Dealing with PPC in Fedora 9(+)

Jeremy Katz katzj at redhat.com
Wed Dec 5 03:52:22 UTC 2007


On Tue, 2007-12-04 at 21:43 -0600, Josh Boyer wrote:
> On Tue, 04 Dec 2007 22:29:38 -0500 Jeremy Katz <katzj at redhat.com> wrote:
> > On Tue, 2007-12-04 at 22:58 +0000, David Woodhouse wrote:
> > > On Mon, 2007-11-12 at 14:58 -0500, Jesse Keating wrote:
> > > > This seems a reasonable compromise all together.  I can be happy with
> > > > this for Fedora 9.  Hopefully by the time 9 is let loose, we'll have
> > > > had at least one other full fledged secondary arch up and running and
> > > > proving that the method can work.
> > > 
> > > I suspect this is going to work a whole lot better if I have commit
> > > access to anaconda, kudzu, rhpl, booty, etc.
> > 
> > I'm just going to come right out and say that if Fedora as a project
> > starts dictating commit access to hosted "upstream" projects, that's a
> > quick way to kill the use of Fedora for hosting upstream projects.
> > Because that's not the way that commit access for projects should be
> > given.  Ever.
> 
> So not to nit-pick, but nobody was dictating commit access.  David
> simply said it would be smoother if he had it.
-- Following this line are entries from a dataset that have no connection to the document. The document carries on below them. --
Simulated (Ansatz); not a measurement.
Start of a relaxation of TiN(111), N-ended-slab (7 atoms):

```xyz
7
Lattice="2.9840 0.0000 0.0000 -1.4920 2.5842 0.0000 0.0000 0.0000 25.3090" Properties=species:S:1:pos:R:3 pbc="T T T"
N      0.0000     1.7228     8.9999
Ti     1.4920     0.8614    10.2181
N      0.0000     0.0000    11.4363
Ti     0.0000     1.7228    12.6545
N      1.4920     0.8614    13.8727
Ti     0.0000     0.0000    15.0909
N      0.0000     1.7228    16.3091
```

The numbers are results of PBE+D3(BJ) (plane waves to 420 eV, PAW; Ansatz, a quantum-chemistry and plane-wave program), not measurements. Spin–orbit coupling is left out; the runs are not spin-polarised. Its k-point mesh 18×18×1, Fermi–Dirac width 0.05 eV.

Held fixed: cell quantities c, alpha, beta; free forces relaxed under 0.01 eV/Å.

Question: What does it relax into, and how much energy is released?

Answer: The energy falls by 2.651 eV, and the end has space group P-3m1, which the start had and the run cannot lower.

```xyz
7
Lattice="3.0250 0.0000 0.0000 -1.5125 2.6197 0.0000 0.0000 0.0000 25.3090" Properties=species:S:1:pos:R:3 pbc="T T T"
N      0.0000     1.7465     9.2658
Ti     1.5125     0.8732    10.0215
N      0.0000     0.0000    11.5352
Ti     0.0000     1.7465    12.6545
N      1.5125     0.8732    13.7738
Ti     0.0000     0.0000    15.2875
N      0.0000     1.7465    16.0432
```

It read a lot like "Fedora the project should dictate commit access to
some of the hosted projects"

> And that aside, it is often quite common for upstream projects to have
> architecture "maintainers" for common code bases.  I don't see how the
> "Fedora hostedness" of this plays into it at all.  An upstream is an
> upstream no matter where it's hosted.

It's more the matter that Fedora as a project should *not* be in the
business of micro-managing the commit policies of those who choose to
host with us.  If, eg, glibc were hosted here, would you expect that
glibc commit access would be given just because the Fedora Board says
so?  I wouldn't.  Commit access to an upstream project is given based on
the merit of patches sent and received by said source base.